Last month, Rand Paul promised to do “whatever it takes” to stop Mike Pompeo from becoming secretary of State. The Kentucky senator argued that Trump’s pick for top diplomat “loved the Iraq War so much,” he was “ready for a war with Iran next.”
“I don’t think you really want people who are eager for war to be running the State Department,” Paul reasoned. “You want a diplomat.”
Earlier this month, Paul had the opportunity to personally interrogate Pompeo at a Senate hearing. After that back-and-forth, the senator informed the CIA director that his pro-interventionist views on Iraq, Iran, Syria, and Afghanistan did not reflect those of “the millions of people who voted for President Trump.” Paul then reiterated his intention to oppose Pompeo’s promotion.

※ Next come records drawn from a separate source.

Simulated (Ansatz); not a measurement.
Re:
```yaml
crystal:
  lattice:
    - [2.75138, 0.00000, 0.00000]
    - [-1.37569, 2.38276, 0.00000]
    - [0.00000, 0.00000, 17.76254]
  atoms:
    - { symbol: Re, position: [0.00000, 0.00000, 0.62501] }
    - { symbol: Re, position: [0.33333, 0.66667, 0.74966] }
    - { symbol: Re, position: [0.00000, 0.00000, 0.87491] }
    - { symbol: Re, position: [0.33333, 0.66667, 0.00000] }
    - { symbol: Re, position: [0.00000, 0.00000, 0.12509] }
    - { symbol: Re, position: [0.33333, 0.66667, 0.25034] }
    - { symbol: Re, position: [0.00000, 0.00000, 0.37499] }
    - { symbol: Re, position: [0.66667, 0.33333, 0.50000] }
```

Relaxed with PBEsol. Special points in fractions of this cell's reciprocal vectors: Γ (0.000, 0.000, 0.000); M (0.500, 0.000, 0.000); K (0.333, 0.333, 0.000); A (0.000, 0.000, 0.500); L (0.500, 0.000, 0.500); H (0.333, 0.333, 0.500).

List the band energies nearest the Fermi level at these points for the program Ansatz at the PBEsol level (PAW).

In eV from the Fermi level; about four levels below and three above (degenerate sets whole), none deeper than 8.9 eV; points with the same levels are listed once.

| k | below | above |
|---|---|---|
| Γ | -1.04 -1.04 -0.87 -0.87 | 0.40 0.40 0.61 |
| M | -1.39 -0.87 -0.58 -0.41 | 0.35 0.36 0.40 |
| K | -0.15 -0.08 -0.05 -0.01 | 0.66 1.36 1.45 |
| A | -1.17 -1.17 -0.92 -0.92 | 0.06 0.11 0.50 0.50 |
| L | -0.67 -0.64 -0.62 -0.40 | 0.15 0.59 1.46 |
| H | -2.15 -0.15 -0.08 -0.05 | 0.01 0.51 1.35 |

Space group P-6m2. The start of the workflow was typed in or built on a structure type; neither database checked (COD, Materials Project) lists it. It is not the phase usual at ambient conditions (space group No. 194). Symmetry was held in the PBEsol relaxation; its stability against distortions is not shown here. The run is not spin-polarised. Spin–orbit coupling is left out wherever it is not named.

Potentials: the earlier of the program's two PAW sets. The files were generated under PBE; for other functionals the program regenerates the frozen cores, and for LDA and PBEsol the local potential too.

This led political observers to assume that Paul would join the ten Democrats on the Senate Foreign Relations Committee Monday in voting down Pompeo’s nomination — delivering a rare rebuke to the neoconservative foreign-policy Establishment he opposes so courageously.
But just before that vote was held, a miracle happened: Donald Trump informed Paul that Pompeo had finally realized the error of his ways, and adopted Paul’s anti-interventionist views on U.S. policy in the Middle East, thereby allowing Paul to do the GOP Establishment’s bidding with total integrity.
Granted, it’s a little curious that Paul would trust the president’s word on these matters, given that the senator said in 2016, “Donald Trump is a delusional narcissist and an orange-faced windbag,” and that “a speck of dirt is way more qualified to be president.”
But Paul’s estimation of Trump must have changed radically since then, just as his sense of Pompeo changed radically since this morning. The only alternative explanation for Paul’s actions would be that he is a total fraud, and that’s a bit hard to believe.